State v. McCormickAnnotate this Case
259 S.E.2d 880 (1979)
298 N.C. 788
STATE of North Carolina v. Timothy Lane McCORMICK.
Supreme Court of North Carolina.
December 4, 1979.
*881 Asst. Public Defenders Malcolm Tye Hunter and James R. Parrish, Jr., Fayetteville, for defendant.
Atty. Gen. Rufus L. Edmisten by Asst. Atty. Gen. Thomas F. Moffitt, Raleigh, for the State.
*882 COPELAND, Justice.
In his fifth assignment of error, defendant contends that the trial judge committed prejudicial error in improperly restricting the testimony of a defense witness as to the reputation of the prosecutrix, Beatrice Bethea. We agree; therefore, the defendant's conviction must be reversed.

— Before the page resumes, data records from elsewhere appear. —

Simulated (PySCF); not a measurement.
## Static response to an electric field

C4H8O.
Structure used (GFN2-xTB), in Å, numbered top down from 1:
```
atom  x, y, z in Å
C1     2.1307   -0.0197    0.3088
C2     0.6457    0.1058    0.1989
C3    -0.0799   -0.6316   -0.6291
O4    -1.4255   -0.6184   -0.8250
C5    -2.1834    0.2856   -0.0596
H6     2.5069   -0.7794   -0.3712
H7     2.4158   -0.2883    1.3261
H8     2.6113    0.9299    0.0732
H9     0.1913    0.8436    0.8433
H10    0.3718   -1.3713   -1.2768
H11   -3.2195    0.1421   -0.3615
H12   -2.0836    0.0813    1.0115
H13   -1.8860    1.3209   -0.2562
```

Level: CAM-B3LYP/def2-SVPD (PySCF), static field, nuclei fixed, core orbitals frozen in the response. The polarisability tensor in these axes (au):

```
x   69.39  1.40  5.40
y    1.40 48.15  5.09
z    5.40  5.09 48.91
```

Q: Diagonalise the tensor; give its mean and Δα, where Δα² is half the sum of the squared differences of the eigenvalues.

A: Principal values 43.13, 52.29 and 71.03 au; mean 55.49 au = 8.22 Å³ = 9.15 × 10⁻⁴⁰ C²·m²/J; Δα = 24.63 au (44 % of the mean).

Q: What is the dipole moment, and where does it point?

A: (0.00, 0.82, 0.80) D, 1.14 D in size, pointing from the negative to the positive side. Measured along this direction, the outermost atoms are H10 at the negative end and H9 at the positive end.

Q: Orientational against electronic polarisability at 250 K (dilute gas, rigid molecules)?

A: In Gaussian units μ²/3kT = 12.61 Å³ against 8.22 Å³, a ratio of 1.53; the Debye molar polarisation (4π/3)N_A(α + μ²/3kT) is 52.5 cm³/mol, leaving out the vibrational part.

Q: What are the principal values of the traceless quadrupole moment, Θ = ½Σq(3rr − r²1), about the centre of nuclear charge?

The applicable law in this State provides that an impeaching character witness, who knows the general reputation and character of the witness about which he plans to testify, may state the reputation of the witness "categorically, I. e., simply saying that it is good or bad, without more, or he may, of his own volition, but without suggestion from counsel offering the witness, amplify or qualify his testimony, by adding that it is good for certain virtues or bad for certain vices. . . ." State v. McEachern, 283 N.C. 57, 68, 194 S.E.2d 787, 794 (1973), quoting State v. Hicks, 200 N.C. 539, 541, 157 S.E. 851, 852 (1931) (Emphasis added.) (Citations omitted.); See also, State v. Bush, 289 N.C. 159, 221 S.E.2d 333, death sentence vacated, 429 U.S. 809, 97 S. Ct. 46, 50 L. Ed. 2d 69 (1976).
Before State v. Hairston, 121 N.C. 579, 28 S.E. 492 (1897), it was permissible to question a witness about the general reputation of the witness to be impeached, State v. Efler, 85 N.C. 585 (1881); State v. Stallings, 3 N.C. 300 (1804); and about that witness' reputation with respect to a specific character trait, State v. Spurling, 118 N.C. 1250, 24 S.E. 533 (1896); Warlick v. White, 76 N.C. 175 (1877).
However, since Hairston it has been the rule that counsel may only ask about the general reputation or character of the witness to be impeached. State v. Stevens, 295 N.C. 21, 243 S.E.2d 771 (1978); State v. Pearson, 181 N.C. 588, 107 S.E. 305 (1921); State v. Neville, 175 N.C. 731, 95 S.E. 55 (1918); State v. Burton, 172 N.C. 939, 90 S.E. 561 (1916). However, the impeaching witness, of his own volition, may say in what respect the witness' reputation is good or bad. State v. McEachern, supra; State v. Hicks, supra; State v. Butler, 177 N.C. 585, 98 S.E. 821 (1919); State v. Summers, 173 N.C. 775, 92 S.E. 328 (1917); State v. Melton, 166 N.C. 442, 81 S.E. 602 (1914); Edwards v. Price, 162 N.C. 243, 78 S.E. 145 (1913); State v. Hairston, supra. See also, Sizemore, Character Evidence in Criminal Cases in North Carolina, 7 Wake Forest L.Rev. 17 (1970).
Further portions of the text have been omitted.